The latest installment hits the Playstation 3 and Xbox 360 for the first time with dream sequences, antagonistic “Order” and harrowing decisions made by the player, yielding five possible endings. Players follow a deep story involving Alex Shepherd (voiced by actor/voice talent Brian Bloom) who seeks to resolve the disappearance of his brother Joshua. It’s a family affair as Alex’s mom, Lillian, and father, Adam, are also involved. A local deputy named Wheeler, looking a bit like Forest Whitaker, and Alex’s childhood friend Elle Holloway round out the cast.
The strong graphics provide great visuals as developers really ramp up the action with some brutal and gory action sequences. The lighting effects cut through objects to make some unique shadows, giving you a constant feeling of fright, yet the dark settings can make important items easy to miss. And then the monsters come. These aberrations range in quickness and strength, prompting an equally eclectic fighting system.

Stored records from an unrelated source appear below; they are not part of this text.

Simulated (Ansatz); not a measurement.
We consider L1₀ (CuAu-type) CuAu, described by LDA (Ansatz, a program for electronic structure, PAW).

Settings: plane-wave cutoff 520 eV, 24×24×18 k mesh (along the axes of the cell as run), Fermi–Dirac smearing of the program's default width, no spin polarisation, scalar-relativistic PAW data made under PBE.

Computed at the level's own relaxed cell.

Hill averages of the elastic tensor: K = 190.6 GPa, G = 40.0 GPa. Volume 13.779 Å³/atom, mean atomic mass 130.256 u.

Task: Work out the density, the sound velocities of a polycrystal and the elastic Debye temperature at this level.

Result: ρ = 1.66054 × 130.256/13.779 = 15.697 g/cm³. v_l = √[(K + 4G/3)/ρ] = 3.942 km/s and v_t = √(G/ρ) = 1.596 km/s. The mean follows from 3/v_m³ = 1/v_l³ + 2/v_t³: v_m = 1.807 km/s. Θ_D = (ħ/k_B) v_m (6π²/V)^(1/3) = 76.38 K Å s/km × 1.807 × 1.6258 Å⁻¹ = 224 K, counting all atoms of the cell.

The fighting system requires rhythm and selective strategies with grappling, evading and fast or strong attacks. The evasive roll works well as a last resort as this fighting system matches our main character, who is a special forces expert, well. The L1 button lets players scroll through the handy inventory wheel for replenishing items while L2 runs through the weapons. The weapon reloading and backing up take some time, but the graphics don’t slow down or freeze even when battling multiple enemies.
Once the danger is gone, players still have to work at progression by taking off boards and other materials that block pathways. Backtracking for specific items can be frustrating, so grab everything you can as you progress through the varied, but eerie settings including the hotel, sewers, power plant, junkyard and lair — yep lair.
The gameplay includes challenging puzzles (don’t look for much help on these ones) and alternate endings (five total), based on player decisions made throughout the game (an effective replay booster), along with the familiar creature confrontations. The soundtrack from Akira Yamaoka enhances this installment, the sixth in the series, with emotional stretches of strings and other haunting arrangements.
This game plays out like a scary movie with player ability to get more involved in the story with expanded interactions, plus key plot choice producing the multiple endings. This survival horror series does not show any signs of slowing down, especially with another Silent Hill movie slated for 2010.
Silent Hill: Homecoming is rated M (Mature) by the ESRB for Blood and Gore, Intense Violence, Language, and Sexual Themes. This game can also be found on Xbox 360.